May 21, 2025

CEZ outlook improves to positive, Baa1 rating affirmed by Moody’s

Investing.com -- Moody’s Ratings today affirmed the Baa1 senior unsecured debt rating of CEZ, a.s. (CEZ) and its baa2 Baseline Credit Assessment (BCA), while improving the outlook from negative to positive.

The change follows the Czech Government’s acquisition of an 80% stake in EDU II, a vehicle previously fully owned by CEZ and set up to manage the construction of two new nuclear plants in the country. The share transfer took place on May 5. CEZ is expected to recover around CZK3.6 billion in 2026, representing 80% of project development costs incurred so far, for its equity share.

CEZ also reported in its first quarter results on May 16 that it will no longer face any contingent liabilities related to these nuclear projects. The company will maintain a 20% ownership in EDU II, but its role in the construction of the two reactors will be limited to advisory and other services under service contracts.

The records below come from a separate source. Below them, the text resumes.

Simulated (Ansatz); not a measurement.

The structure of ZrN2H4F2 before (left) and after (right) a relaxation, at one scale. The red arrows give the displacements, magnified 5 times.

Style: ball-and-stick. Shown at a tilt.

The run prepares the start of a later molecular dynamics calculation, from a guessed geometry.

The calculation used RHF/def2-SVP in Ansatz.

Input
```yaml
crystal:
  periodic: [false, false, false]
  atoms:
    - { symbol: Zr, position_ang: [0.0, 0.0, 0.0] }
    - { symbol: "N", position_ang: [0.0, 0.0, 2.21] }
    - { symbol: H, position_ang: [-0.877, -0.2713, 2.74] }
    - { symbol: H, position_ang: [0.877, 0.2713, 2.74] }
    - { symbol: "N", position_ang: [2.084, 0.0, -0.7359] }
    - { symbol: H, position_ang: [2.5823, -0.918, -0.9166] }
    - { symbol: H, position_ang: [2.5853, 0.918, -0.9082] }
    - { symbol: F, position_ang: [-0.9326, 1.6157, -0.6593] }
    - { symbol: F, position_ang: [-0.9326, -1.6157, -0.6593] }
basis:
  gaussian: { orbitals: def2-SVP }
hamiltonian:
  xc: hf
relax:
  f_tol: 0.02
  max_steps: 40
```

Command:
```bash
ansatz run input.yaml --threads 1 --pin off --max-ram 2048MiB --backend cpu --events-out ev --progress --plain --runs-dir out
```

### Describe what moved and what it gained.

The Czech utility company’s rating affirmation is due to the significant reduction in potential exposure to new nuclear plant construction in its business profile. Moody’s noted that CEZ will continue to focus on its regulated network activities and power generation from existing lignite and nuclear plants, and invest in new renewable and gas-fired generation.

The positive outlook on CEZ is a reflection of the removal of most construction and commissioning risks associated with the EDU II plants. This change evidences the Government’s ongoing focus on CEZ’s financial profile, and its policy to position CEZ to manage the energy transition and related investment in the Czech Republic.

Over the next few years, CEZ plans to invest in a combination of capital expenditures for its distribution network and incremental renewable and gas capacity. The pace of these investments is expected to be slower than previously anticipated, allowing CEZ to integrate last year’s acquisition of GasNet, s.r.o. without weakening its credit metrics below the threshold set for maintaining the current rating.

The Baa1 rating and baa2 BCA of CEZ continue to reflect its leading position in the Czech electricity market and well-balanced vertical integration. The low-cost nature of its nuclear and lignite power generation fleet and the relatively stable and predictable cash flow generated by its electricity and gas distribution activities in the Czech Republic are also factors.

However, these positives are offset by CEZ’s relatively high exposure to merchant power generation, limited geographical diversification, exposure to decarbonization policies due to its centralized and carbon-intensive power generation, and risks associated with its large investment plan.

The ratings could be upgraded if CEZ successfully executes its long-term strategy while preserving balance sheet strength. Upward pressure could also occur if the upcoming election in the Czech Republic does not result in a reversal of CEZ’s materially reduced risk exposure related to new nuclear construction.

Conversely, a downgrade could occur if CEZ fails to maintain a financial profile commensurate with Moody’s guidance for FFO/net debt and RCF/net debt, or if CEZ becomes involved in the development of new nuclear projects in the Czech Republic to an extent that exposes the company to potential construction risks.